Real World Feedback and Control

Feedback and control systems are more familiar than their fancy name makes them sound. A large range of objects, from automatic doors and faucets to drones and spaceships rely on feedback and control systems. 

These systems have sensors, computers, and actuators that change the behavior of the machine based on observed light, movement, sound, heat, interference, etc. The control system, for example, can use if/else statements to make the machine behave one way when its sensor observes a specific property in its surrounding and to act differently otherwise. 

The diagram above shows the general mechanism by which feedback and control systems work.

In class, we have seen two types of feedback and control systems -- open and closed loop. We have also used light sensors, ultrasonic sesnsors, encoders, and switches in combination with Arduino sketches to change and control the behavior of SciBorgs. 

Below, I present four common feedback and control systems I encounter daily: automatic doors, automatic water dispensers and faucets, automatic phone operators and smoke detector alarms. 

1) Automatic doors 

Such doors use light sensors, touch switches, or other sensors to open doors for a given amount of time in response to an observed change in the surrounding. 

PIR Sensor

Some automatic doors use PIR (Passive Infrared Sensor) to detect the presence of humans. The near-black-body irradiation from our body due to our temperature is mostly in the form of infrared waves (~9500 nm). And the intensity (or the number of photons reaching the sensor) increases with shorter distance between the source and the detector. So the intensity of IR photons detected by the sensor on an automatic door increases when a human is near the sensor. The PIR has a crystal whose temperature increases upon irradiation (by the IR waves reaching it). This temperature creates an electric signal/charge that communicates with the micro-controller. The micro-controller orders the motors and other actuators in the system to move such that the door opens when there is a high IR signal (or change thereof) and close after a certain delay, and remain closed when the IR signal is low in terms of intensity: the person is far; or in terms of temperature: the radiation reaching the sensor is only that of the surrounding inanimate materials. 
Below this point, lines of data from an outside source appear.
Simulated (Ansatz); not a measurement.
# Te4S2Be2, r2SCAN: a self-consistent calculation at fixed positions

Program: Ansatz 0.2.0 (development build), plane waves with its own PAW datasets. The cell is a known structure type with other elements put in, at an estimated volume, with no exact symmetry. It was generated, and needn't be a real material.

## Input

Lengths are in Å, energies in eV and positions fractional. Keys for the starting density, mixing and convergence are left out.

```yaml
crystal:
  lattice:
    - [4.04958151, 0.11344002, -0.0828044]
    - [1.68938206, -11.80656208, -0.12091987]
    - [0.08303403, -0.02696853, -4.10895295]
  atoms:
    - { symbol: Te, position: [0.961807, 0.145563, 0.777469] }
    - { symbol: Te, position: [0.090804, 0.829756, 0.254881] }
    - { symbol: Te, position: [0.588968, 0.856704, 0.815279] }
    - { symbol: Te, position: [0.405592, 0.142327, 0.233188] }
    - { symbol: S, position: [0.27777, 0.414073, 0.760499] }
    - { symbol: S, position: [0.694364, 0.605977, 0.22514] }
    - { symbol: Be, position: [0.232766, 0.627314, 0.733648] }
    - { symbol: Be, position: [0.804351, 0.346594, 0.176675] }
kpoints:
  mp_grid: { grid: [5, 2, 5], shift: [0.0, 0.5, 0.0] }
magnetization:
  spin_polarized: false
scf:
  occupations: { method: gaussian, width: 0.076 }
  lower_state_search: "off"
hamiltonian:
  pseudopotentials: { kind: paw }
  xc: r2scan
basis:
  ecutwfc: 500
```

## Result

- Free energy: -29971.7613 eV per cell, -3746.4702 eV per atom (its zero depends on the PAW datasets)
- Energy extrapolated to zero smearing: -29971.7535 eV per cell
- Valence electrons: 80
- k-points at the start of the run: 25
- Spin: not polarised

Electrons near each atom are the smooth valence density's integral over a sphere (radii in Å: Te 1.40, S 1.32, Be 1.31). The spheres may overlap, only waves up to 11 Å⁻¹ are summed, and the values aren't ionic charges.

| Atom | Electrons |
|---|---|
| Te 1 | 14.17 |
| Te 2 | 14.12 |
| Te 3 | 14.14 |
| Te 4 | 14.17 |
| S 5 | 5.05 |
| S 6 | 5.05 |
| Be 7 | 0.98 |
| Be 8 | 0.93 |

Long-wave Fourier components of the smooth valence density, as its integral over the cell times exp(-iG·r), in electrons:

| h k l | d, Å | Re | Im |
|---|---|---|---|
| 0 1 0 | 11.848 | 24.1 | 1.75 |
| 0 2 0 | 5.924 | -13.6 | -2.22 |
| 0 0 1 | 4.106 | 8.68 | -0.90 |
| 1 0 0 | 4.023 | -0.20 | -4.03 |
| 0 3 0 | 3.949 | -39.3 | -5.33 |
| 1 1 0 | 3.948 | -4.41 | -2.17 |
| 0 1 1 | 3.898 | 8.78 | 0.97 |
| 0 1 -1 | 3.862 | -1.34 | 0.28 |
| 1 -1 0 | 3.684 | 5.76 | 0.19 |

Note: This sensor is called "passive" because unlike ultrasonic sensors, for example, it doesn't send out waves and measure the time delay before they return to observe something about the surrounding. It simply detects input from the environment. 

This has the following uses: 

•  If a person cannot open the door due to a disability, because their hands are full, or they are too weak to do so (for example, a child), it is convenient to have an automatic door that doesn't need force to open.
• Since the amount of time the door stays open is controlled, it avoids the risk of leaving the door open for too long and wasting either heater or AC energy.

Some drawbacks:

• Since the specific sensor I discussed only detects IR reaching it an not the identity of the emitter, it can let either animals or children in our out the of the building without adult supervision. 
• It adds to the load of power use by the building. We would spend more energy on doors than we would if we manually opened them. But often this drawback is overcome by the many advantages of such systems. 

2) Automatic faucets

Automatic faucets can also use PIR but since one might want to wash items with temperatures lower than that of humans, such faucets also use ultrasonic sensors or infrared light next to a an IR detector to "measure the presence" of an item within a predefined distance. The object interrupts a light beam from the ultrasonic or the IR source and which reflect back to the sensors. If the reflection time is in the range of the calibrated value for a hand under the faucet (AKA not the sink or other items in the surrounding), an electric signal is sent to a solenoid valve (an electromagnet) to turn on the faucet. Otherwise, the solenoid valve isn't activated and the faucet remains closed. 

Advantages: 

• It prevents water waste because if a person forgets to close the faucet, the IR or ultrasonic interruption is no longer present and the faucet turns off instantaneously
• It is also sanitary especially in public bathrooms where manually opening faucets may introduce us to several germs. 

Drawbacks: 

• The specific systems described above don't allow the user to choose the water temperature. 
• While we save a lot of water, we have to sacrifice some electrical power. 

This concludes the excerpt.